Various excerpts (citations omitted) from Justice Scalia’s dissent (joined by the Chief Justice and Justices Thomas and Alito):
Today, for the first time in our Nation's history, the Court confers a constitutional right to habeas corpus on alien enemies detained abroad by our military forces in the course of an ongoing war…. The writ of habeas corpus does not, and never has, run in favor of aliens abroad; the Suspension Clause thus has no application, and the Court's intervention in this military matter is entirely ultra vires.
The game of bait-and-switch that today's opinion plays upon the Nation's Commander in Chief will make the war harder on us. It will almost certainly cause more Americans to be killed. That consequence would be tolerable if necessary to preserve a time-honored legal principle vital to our constitutional Republic. But it is this Court's blatant abandonment of such a principle that produces the decision today. The President relied on our settled precedent in Johnson v. Eisentrager (1950), when he established the prison at Guantanamo Bay for enemy aliens.
[I]n response [to the Court’s 2006 ruling in Hamdan v. Rumsfeld], Congress, at the President's request, quickly enacted the Military Commissions Act, emphatically reasserting that it did not want these prisoners filing habeas petitions. It is therefore clear that Congress and the Executive—both political branches—have determined that limiting the role of civilian courts in adjudicating whether prisoners captured abroad are properly detained is important to success in the war that some 190,000 of our men and women are now fighting…. What competence does the Court have to second-guess the judgment of Congress and the President on such a point? None whatever. But the Court blunders in nonetheless. Henceforth, as today's opinion makes unnervingly clear, how to handle enemy prisoners in this war will ultimately lie with the branch that knows least about the national security concerns that the subject entails.

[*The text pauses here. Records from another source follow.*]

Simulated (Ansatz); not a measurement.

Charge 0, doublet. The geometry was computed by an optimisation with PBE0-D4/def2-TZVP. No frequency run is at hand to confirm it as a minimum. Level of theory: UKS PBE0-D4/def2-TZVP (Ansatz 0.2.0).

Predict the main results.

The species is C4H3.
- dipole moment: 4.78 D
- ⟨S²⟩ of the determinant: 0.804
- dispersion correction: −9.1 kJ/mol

What drives today's decision is neither the meaning of the Suspension Clause, nor the principles of our precedents, but rather an inflated notion of judicial supremacy. The Court says that if the extraterritorial applicability of the Suspension Clause turned on formal notions of sovereignty, "it would be possible for the political branches to govern without legal constraint" in areas beyond the sovereign territory of the United States. That cannot be, the Court says, because it is the duty of this Court to say what the law is. It would be difficult to imagine a more question-begging analysis.… Our power "to say what the law is" is circumscribed by the limits of our statutorily and constitutionally conferred jurisdiction. And that is precisely the question in these cases: whether the Constitution confers habeas jurisdiction on federal courts to decide petitioners' claims. It is both irrational and arrogant to say that the answer must be yes, because otherwise we would not be supreme.
Putting aside the conclusive precedent of Eisentrager, it is clear that the original understanding of the Suspension Clause was that habeas corpus was not available to aliens abroad, as Judge Randolph's thorough opinion for the court below detailed.… It is entirely clear that, at English common law, the writ of habeas corpus did not extend beyond the sovereign territory of the Crown.
Today the Court warps our Constitution in a way that goes beyond the narrow issue of the reach of the Suspension Clause, invoking judicially brainstormed separation-of-powers principles to establish a manipulable "functional" test for the extraterritorial reach of habeas corpus (and, no doubt, for the extraterritorial reach of other constitutional protections as well). It blatantly misdescribes important precedents, most conspicuously Justice Jackson's opinion for the Court in Johnson v. Eisentrager. It breaks a chain of precedent as old as the common law that prohibits judicial inquiry into detentions of aliens abroad absent statutory authorization. And, most tragically, it sets our military commanders the impossible task of proving to a civilian court, under whatever standards this Court devises in the future, that evidence supports the confinement of each and every enemy prisoner. The Nation will live to regret what the Court has done today.